According to a report issued by the Securities and Exchange Commission (SEC) on April 2, 2013, companies may use social media outlets such as Facebook, Tumblr, Twitter, and the like to make material public announcements in compliance with Regulation FD (Fair Disclosure) so long as they alert investors that they will use those social media channels to disseminate such information.
At issue was the question whether information released on social media could constitute selective disclosure by companies and therefore violate Regulation FD. Regulation FD requires company announcements to reach the public broadly and non-exclusively. The SEC’s report concluded that announcements using social media are subject to Regulation FD, but that such outlets would be covered by the SEC’s 2008 guidance (which originally only pertained to company websites) that material nonpublic information may be properly released through those forums when investors are told in advance where to look for the information.
The SEC’s report provides clarity to companies seeking to take advantage of emerging means of communications. Companies should review their formal means of public communication (both traditional and non-traditional) and consider situations in which employees and others could make unplanned or inadvertent public announcements, and ensure that they either effectively restrict these avenues of communication or alert investors, the market and the media that these are potential sources of company information.
The SEC’s report was triggered by its consideration of a Facebook post made by Netflix, Inc. Chief Executive Officer Reed Hastings on his personal Facebook page on July 3, 2012. Mr. Hastings had posted that Netflix had streamed 1 billion hours of content during June 2012. The SEC was concerned that the announcement could constitute material nonpublic information and that it was made in a forum where Netflix (a public company) had not made any prior announcements and into which it had never said it might release information. The SEC also was concerned that the announcement was never reproduced on Netflix’s own website, by press release or by Form 8-K.

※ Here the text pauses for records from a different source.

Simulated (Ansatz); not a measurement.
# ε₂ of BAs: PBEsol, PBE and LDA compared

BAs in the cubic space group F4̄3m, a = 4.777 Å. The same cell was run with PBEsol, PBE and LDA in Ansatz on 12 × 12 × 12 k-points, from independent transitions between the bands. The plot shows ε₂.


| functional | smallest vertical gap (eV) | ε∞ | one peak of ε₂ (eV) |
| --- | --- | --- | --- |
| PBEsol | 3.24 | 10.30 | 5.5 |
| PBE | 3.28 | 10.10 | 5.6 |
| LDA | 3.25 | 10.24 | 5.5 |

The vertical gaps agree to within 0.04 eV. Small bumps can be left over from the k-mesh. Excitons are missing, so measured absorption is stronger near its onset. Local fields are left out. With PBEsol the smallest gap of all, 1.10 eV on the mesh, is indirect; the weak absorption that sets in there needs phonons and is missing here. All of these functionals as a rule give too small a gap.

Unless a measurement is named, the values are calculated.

The SEC decided not to pursue an action against Netflix or Mr. Hastings, and admitted that the case’s facts reflect new and uncharted territory. Notwithstanding this, the SEC report stated that in the future the SEC would generally not consider the release of material nonpublic information on a company officer’s personal social media site to be an acceptable method of Regulation FD disclosure unless the company had previously announced that the site was a potential source of company information (thus putting investors, the market and the media on alert to check such social media page for updates).